Mozilla updates DeepSpeech with an English language model that runs 'faster than real time'

DeepSpeech, a suite of speech-to-text and text-to-speech engines maintained by Mozilla’s Machine Learning Group, this morning received an update (to version 0.6) that incorporates one of the fastest open source speech recognition models to date. In a blog post, senior research engineer Reuben Morais lays out what's new and enhanced, as well as other spotlight features coming down the pipeline.

The latest version of DeepSpeech adds support for TensorFlow Lite, a version of Google's TensorFlow machine learning framework that's optimized for compute-constrained mobile and embedded devices. It has reduced DeepSpeech's package size from 98MB to 3.7MB and its built-in English model size -- which has a 7.5% word error rate on a popular benchmark and which was trained on 5,516 hours of transcribed audio from WAMU (NPR), LibriSpeech, Fisher, Switchboard, and Mozilla's Common Voice English data sets -- from 188MB to 47MB. Plus, it has cut down DeepSpeech's memory consumption by 22 times and boosted its startup speed by over 500 times.

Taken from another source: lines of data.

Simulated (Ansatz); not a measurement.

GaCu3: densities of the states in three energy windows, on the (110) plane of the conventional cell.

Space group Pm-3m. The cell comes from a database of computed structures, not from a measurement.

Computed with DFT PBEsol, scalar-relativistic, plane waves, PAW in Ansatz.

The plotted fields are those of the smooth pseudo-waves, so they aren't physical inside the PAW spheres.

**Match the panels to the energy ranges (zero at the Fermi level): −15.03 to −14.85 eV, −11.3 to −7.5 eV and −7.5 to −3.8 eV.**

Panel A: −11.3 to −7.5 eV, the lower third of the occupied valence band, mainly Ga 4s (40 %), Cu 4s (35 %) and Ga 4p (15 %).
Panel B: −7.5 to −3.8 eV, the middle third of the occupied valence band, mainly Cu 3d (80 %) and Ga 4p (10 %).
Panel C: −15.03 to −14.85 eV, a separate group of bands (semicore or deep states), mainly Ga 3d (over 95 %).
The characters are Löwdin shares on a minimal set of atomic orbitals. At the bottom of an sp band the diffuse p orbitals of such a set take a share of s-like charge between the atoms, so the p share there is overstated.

This more efficient English language model -- which runs "faster than real time" on a single core of a Raspberry Pi 4 and which is 50% smaller than before (including the inference code and the trained model) -- is available on Windows, macOS, and Linux as well as Android.

DeepSpeech 0.6 is much more performant overall, thanks in part to a new streaming decoder that enables "consistent" low latency and memory utilization regardless of the length of audio being transcribed. Additionally, the platform's two main subsystems -- an acoustic model that receives audio features as inputs and outputs character probabilities, plus a decoder that transforms character probabilities into textual transcripts -- are both now capable of streaming. This means that there's no longer any need for carefully tuned silence detection algorithms, said Morais.

The new DeepSpeech provides transcriptions 260 milliseconds after the end of the audio, or 73% faster than before the streaming decoder was implemented. As for intermediate transcript requests at seconds 2 and 3 of audio files, they're returned in a fraction of the time.

That's not all that's improved on the performance side of the equation. Now, thanks to an upgrade to TensorFlow 1.14 and the adoption of newly available APIs, DeepSpeech is up to two times faster when it comes to model training. Moreover, it's capable of fully training and deploying models at different sample rates (e.g., 8kHz for telephony data), and the new decoder exposes timing and confidence metadata for each character in the transcript.

Lastly, DeepSpeech now offers packages for Windows, with .NET, Python, JavaScript, and C bindings, the first of which is available in the NuGet Gallery and which can be installed from Visual Studio directly. An example is available in DeepSpeech's repository, containing code demonstrating transcription from an audio file and from a microphone or other audio input device.

Mozilla's work in natural language processing extends to the aforementioned Common Voice data set, which was recently updated with 1,400 hours of speech across 18 languages. It's one of the largest multi-language dataset of its kind, Mozilla claims -- substantially larger than the Common Voice corpus it made publicly available eight months ago, which contained 500 hours (400,000 recordings) from 20,000 volunteers in English -- and it'll soon grow larger still. The organization says that data collection efforts in 70 languages are actively underway via the Common Voice website and mobile apps.